Debt to capital for HTS stock is 86.27%. Market cap is 2.9B and revenue is 451.9 million. Dividend payout ratio is 98 times earnings which is in line with the industry average.

The Married Put Or Put Collar Margin Use Strategy

The idea of the married put or put collar option using margin is basically to capture the dividend, pay a small amount of interest on the margin cost and buy the leap put option to protect against downside in the stock.

The HTS Stock chart for the past year is below. Like any stock there is always room for it to fall and in October last year HTS stock had fallen to a low of $22.33. Because stocks are risky assets, the married put or put collar option makes sense. If HTS stock fell from $29 to $23, that would represent a loss of 20.6%, so the protection provided by the married put or put collar option is warranted.

Married Put or Put Collar Option on HTS Story

The above chart shows HTS Stock for the past 12 month period

In the example from the forum member, he is buying 100 shares of HTS stock for $29.24 for a total outlay of $2924.00. None of the figures in this article include commission. He is then purchasing 1 January 2014 leap put options at the $27 strike for $3.42 to create his married put or put collar option.

Total cost to buy the leap puts is $342.00.

The investor will therefore borrow on margin a total of $2924.00 plus $342.00 = $3266.00

Margin rate at 1.5% means if the trade is held from July to Jan 2014 and rates do not change, the investor will pay a total cost of $72.48 in interest for 540 days of or about 18 months of margin use.

The current dividend is .90 cents per quarter. The investor will earn the Sept and Dec 2012 dividends plus Mar, Jun, Sep and Dec 2013 dividends for a total dividend income of $540.00 if the dividend is unchanged at .90 cents.

Overall then the investor is spending $72.48 in interest payments and will earn $540.00 in dividend income. Total income earned with be $467.52 for a return of 14.3% which is still less than 1% a month.

If the stock should fall to or below $27.00, the investor will lose another $224.00 ($29.24 purchase price less $27 exercise price). Total income would then be $243.52. Total return if the stock ends up at $27.00 would be $243.52 against an outlay of $3266.00 in margin, for a gain of 7.4%.  This is a poor gain for an 18 month period.

If the dividend is cut back to .75 cents the trade will still be profitable but not worthwhile holding.

The Best Gain From This Married Put or Put Collar Option

The best possible gain from this married put or put collar option would not actually be the dividend earned. Instead it would be if the stock rises to or above $30.00 or if it fell below $26.50. In fact if HTS Stock should fall below $26.00 the protective put from the married put or put collar option will become quite attractive.

A dividend cut could turn out to be a blessing and highly profitable. I would have to think that the chance of the HTS Stock dividend being cut below .75 cents by January 2014 is minimal but even if it did occur, the married put will continue to grow no matter how low the stock should fall. In the event of a default in the company, the married put would reflect a huge gain and aside from a terrific run-up in the stock, a collapse would actually be most welcomed.

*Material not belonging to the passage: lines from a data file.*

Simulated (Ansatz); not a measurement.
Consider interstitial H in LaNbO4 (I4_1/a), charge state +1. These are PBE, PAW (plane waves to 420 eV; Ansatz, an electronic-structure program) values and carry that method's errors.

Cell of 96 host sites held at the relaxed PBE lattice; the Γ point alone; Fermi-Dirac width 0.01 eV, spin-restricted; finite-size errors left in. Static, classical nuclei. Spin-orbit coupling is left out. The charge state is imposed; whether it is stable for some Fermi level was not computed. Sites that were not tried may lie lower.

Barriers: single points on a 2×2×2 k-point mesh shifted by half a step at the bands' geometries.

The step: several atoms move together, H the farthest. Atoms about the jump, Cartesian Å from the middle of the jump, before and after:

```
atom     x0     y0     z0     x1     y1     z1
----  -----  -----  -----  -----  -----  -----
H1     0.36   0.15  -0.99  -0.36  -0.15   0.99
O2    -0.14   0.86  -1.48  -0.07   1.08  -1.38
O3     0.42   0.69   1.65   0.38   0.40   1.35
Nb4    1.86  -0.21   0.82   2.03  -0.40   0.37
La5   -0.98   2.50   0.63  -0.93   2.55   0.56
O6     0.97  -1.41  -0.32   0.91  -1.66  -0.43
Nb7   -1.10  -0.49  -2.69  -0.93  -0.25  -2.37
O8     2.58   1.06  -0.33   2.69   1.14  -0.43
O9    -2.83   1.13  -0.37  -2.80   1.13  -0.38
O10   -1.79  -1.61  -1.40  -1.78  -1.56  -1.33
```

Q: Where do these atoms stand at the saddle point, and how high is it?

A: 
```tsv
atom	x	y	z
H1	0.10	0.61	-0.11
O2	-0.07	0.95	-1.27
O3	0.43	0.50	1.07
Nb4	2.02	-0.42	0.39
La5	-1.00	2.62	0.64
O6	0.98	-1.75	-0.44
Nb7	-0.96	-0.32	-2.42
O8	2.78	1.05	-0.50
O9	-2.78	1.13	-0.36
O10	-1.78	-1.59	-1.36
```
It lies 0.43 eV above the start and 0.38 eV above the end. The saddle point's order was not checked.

Another problem with the forum member’s strategy is that the chance of buying the January 2014 $27 put for $3.42 is slim as it is trading at $3.40 bid and $4.00 ask and the options are extremely illiquid with low open interest and wide spreads between bid and ask. For example the January 2014 $30 put is at $5.60 bid and $7.80 ask today (July 9). This makes putting in place a married put or put collar option on a stock like HTS stock very difficult for more than just a small handful of shares.

If the investor ends up buying the January 2014 $27 put for closer to $4.00 the trade’s return will naturally be smaller and as this is an 18 month trade, I would want at least 1% a month guaranteed return to risk my capital for such a lengthy period in a married put or put collar option. While I have often sold leap puts or covered calls, a married put or put collar option trade will need more tweaking should the trade become less profitable as the months advance, while selling naked puts or covered calls in leaps is much easy to manage over the 18 month period.

Enhancing The Married Put or Put Collar With Covered Calls

This trade could be improved by selling a covered call, if the goal of this married put or put collar option was primarily to earn the dividend.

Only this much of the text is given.